Implement error budget to gauge how much time is spent in features and how much in tech debt
From the CI Long polling retro
This comes from the SRE book, the general idea is that we should be tracking an SLA, and we should target at meeting it exactly. This means that if we want to have an SLA of 99.5, if we are under it, 99.4 for ex. we can't introduce new changes that will make things unstable. If you are above it you can introduce breaking change because you have error budget left.
So far so good and makes sense, but then this book introduces another concept that is quite interesting: this error budget has to be spent, this means that while you are over your SLA you can make changes, and you have room to deliver new features and whatever makes sense, but also that in case you are still over your SLA you need to induce an outage to avoid people assuming that systems will be 100% available. You have to meet your SLA from both directions either unintentionally or intentionally.
When the error budget is depleted, your team needs to work on preventing failure so you can meet your SLA in the next cycle.
Since we are moving into a culture where teams own their own services the impact of this error budget could be huge.
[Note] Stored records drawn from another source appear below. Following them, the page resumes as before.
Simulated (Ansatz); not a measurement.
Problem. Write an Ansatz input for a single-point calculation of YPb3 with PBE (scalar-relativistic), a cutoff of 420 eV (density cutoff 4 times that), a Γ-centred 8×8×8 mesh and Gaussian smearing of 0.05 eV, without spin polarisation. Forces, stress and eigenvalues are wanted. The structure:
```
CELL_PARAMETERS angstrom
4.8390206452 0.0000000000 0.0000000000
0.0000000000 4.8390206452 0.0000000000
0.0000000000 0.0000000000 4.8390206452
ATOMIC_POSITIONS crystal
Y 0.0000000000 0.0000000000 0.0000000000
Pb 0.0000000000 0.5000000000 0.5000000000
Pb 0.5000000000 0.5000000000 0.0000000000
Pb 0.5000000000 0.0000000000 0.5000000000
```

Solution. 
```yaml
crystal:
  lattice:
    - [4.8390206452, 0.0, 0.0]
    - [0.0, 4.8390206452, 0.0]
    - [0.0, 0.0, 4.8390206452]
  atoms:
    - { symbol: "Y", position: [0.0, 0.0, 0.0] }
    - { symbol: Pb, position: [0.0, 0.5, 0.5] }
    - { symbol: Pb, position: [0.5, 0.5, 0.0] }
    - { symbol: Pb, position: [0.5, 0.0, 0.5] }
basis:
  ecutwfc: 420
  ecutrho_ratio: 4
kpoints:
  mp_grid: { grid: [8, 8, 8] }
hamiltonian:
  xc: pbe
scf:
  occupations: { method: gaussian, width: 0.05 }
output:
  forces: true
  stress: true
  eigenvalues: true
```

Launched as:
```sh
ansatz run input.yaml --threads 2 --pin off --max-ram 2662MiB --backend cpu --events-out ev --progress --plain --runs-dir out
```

For example, forcing the filesystem to fail and going away will force the rest of the systems to evolve and be able of surviving such a failure, same for the DB, same for git, same for sidekiq. This will force the whole application to degrade gracefully. This will be so because the failure of one system will impact the SLA of the other systems: if your system is impacted by the failure of another you lose error budget, so you are forced to work in preventing failure.
This is so because one thing is that the application fails with a 502, and a different thing is that the application replies with text and provides context of why it could not fulfill the request (disks are not available, for ex), in which case you are complying with your SLA because you are degrading your service within the available resources, and you are being explicit about what the problem is, which makes everyone else's life easier.